As China continues to face host of threats to the country's status quo from Hong Kong, it has warned the semi-autonomous city-state to forget its dream of obtaining complete separation from the mainland.
A senior Chinese official on Saturday (31 December) reiterated the Communist party's stand and ruled out independence for Hong Kong under "one country, two systems" arrangement.
The head of China's Hong Kong Macau Affairs Office, Wang Guangya, told pro-Beijing Hong Kong magazine The Bauhinia that "under 'one country, two systems' there is absolutely no space for 'Hong Kong independence'", in comments carried in the ruling Communist Party's People's Daily on Saturday.
However, he added that there can be tolerance for difference in the systems between Hong Kong and Beijing.
The communist leaders are said to be increasingly worried about the new growing pro-democracy movement in Hong Kong, the former British colony, which returned to mainland rule in 1997. The recent protests in the city have further irked Beijing as it doesn't want Hong Kong to break the long-standing autonomy known as "one country, two systems".
"Hong Kong is an inseparable part of the country and in no situation is 'Hong Kong independence' allowed. This is a bottom line that cannot be touched in 'one country, two systems'," Reuters cited Wang as saying.
He agreed that given this agreement is new - and has no ready-made experience to draw from – it results in "new situations, new problems and new challenges".
"You can't expect it to be all plain sailing. The central government has confidence in and patience with Hong Kong. As long as the 'one country' principle is not damaged, the difference in the 'two systems' absolutely can be tolerated and respected," Wang added.
Earlier in November, China's parliament staged a rare interpretation of Hong Kong's mini-constitution, the Basic Law. It barred pro-independence lawmakers in the city from taking oath for office.
Wang defended this interpretation and said it did not affect the independence of the legal system in Hong Kong. However, that independence cannot stop China's parliament's ability to interpret the Basic Law, he added.

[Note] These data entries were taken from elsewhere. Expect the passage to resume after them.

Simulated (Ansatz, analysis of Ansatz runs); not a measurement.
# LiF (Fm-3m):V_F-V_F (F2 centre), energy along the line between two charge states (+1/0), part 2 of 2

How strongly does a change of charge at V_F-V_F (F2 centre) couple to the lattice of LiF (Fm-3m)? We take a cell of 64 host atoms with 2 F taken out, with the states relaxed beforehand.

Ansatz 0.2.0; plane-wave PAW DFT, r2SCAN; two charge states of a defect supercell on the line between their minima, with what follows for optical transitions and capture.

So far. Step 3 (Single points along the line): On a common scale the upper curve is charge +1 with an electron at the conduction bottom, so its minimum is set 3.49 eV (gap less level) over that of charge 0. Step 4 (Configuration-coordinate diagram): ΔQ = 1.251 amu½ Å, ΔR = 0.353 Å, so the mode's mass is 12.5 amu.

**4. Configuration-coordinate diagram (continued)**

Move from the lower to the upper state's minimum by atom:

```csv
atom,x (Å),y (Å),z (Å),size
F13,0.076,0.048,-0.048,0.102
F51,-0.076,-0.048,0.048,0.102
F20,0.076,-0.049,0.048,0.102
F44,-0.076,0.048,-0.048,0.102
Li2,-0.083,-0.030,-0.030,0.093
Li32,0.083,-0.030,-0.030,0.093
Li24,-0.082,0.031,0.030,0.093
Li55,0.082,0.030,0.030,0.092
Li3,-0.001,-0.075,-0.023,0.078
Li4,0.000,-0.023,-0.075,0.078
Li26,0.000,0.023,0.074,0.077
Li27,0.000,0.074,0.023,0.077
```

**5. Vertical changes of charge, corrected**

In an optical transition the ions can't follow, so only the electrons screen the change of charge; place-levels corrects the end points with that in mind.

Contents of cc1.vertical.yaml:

"It needs to be pointed out that the independence of the legal system is an important principle of the rule of law in Hong Kong, and the central government has always cherished and protected the independence of Hong Kong's legal system," Reuters cited Wang as saying.
Since Beijing has the ultimate control, Hong Kong democracy fighters are said to be constantly anxious that the Communist Party rulers are interfering to head off dissent. Chinese President Xi Jinping said last week that he supported the pro-China Hong Kong government's move to curb any actions that calls for or promotes independence for the global financial hub.